Does the stress energy tensor scale with the metric tensor? Question
I had some thoughts from a previous question of mine.
If I have a metric $g^{\mu \nu}$
$$g^{\mu \nu} \to \lambda g^{\mu \nu}$$
Then does it automatically follow for the stress energy tensor $T^{\mu \nu}$:
$$T^{\mu \nu} \to \lambda^2 T^{\mu \nu}~?$$
If not, a counter-example will suffice. If yes, a proof will do.
Example
Consider the stress energy tensor for a perfect fluid:
$$T^{\mu \nu} = \left(\rho + \frac{p}{c^2} \right) U^{\mu} U^\nu + p g^{\mu \nu}, $$
Now keeping our notation ambiguous:
$$g^{\mu \nu} \to \lambda^2 g^{\mu \nu}$$
But $$g^{\mu \nu} g_{\mu \nu} = 4$$
Thus
$$ g_{\mu \nu} \to \frac{1}{\lambda^2}g_{\mu \nu} $$
We also know:
$$  g_{\mu \nu}  U^{\mu} U^\nu = c^2 $$
Thus,
$$  U^{\mu} U^\nu  \to  \lambda^2 U^{\mu} U^\nu $$
Thus we have effectively done the following:
$$ T^{\mu \nu} \to \lambda^2 T^{\mu \nu} $$
Edit:
I seem to have come to the opposite conclusion from the answers posted below. I was hoping someone could address this? Consider the Einstein tensor:
$$G^{\alpha \beta} = (g^{\alpha \gamma} g^{\beta \zeta} -\frac{1}{2} g^{\alpha \beta} g^{\gamma \zeta})( \Gamma^{\epsilon}_{\gamma \zeta , \epsilon} - \Gamma^{\epsilon}_{\gamma \epsilon, \zeta} + \Gamma^{\epsilon}_{\epsilon \tau} \Gamma^{\tau}_{\gamma \zeta} - \Gamma^{\epsilon}_{\zeta \tau} \Gamma^{\tau}_{\epsilon \gamma} )$$
(The Christoffel symbols are scale invariant). Thus
$$ G^{\mu \nu} \to \lambda^2 G^{\mu \nu}$$
?
 A: What you're asking about is a specific case of Weyl transformations of the form
$$ g_{ab} \rightarrow e^{-2\phi(x)}g_{ab}
$$
where $\phi$ is a constant. Under these, the Ricci scalar is not invariant (even for a constant rescaling with $\phi(x)=c$). To answer your question about $T^{\mu \nu}$, you need to have the precise form of your matter action. In general, you cannot say one way or the other whether the energy-momentum tensor is scale-invariant, or what factors of $\lambda$ it'll pick up. But the relation $T^{\mu \nu} \rightarrow \lambda T^{\mu \nu}$ won't hold in general.

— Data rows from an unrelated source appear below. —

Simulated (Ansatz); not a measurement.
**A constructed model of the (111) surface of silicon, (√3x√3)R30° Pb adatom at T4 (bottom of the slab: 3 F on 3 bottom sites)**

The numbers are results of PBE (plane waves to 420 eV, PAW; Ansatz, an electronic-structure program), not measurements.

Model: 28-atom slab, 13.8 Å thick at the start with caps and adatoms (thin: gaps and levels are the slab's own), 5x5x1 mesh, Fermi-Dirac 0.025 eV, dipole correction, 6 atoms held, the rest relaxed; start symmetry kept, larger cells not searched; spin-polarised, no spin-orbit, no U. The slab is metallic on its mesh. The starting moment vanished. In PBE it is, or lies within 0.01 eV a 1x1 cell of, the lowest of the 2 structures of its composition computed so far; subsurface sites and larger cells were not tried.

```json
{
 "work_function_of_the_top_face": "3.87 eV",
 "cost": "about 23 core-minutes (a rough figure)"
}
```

You can find details about this sort've thing when looking at paper at papers about scale-invariance in GR and Weyl gravity (which is constructed to be scale invariant), e.g. https://arxiv.org/abs/gr-qc/0312024. The issues of matter coupling (which is more in line with your question) is a little more complicated and usually taken on a case-by-case basis.
A: To supplement Eletie's answer, note that under the transformation $g\mapsto \lambda g$ with $\lambda$ an $\mathbb R$-valued constant, the Christoffel symbols remain unchanged because $\Gamma \sim g^{-1}(\partial g + \partial g - \partial g)$, which means that the Riemann tensor $\mathrm {Riem} = \mathrm d\Gamma - \Gamma\wedge \Gamma$ and the Ricci tensor remain unchanged while the Ricci scalar transforms as $R \sim g^{-1} \mathrm{Ric} \mapsto \lambda^{-1} R$.  The Einstein tensor therefore remains invariant, since $\mathrm{Ein}\sim \mathrm{Ric} -  \frac{1}{2}R g.$
In other words, if $g$ is a solution to Einstein's equations for a given stress-energy tensor $T$, then $\lambda g$ is a solution for the same $T$.  If $T\mapsto T'=\lambda T$, then the corresponding solution $g'$ is not related to $g$ by a simple scaling.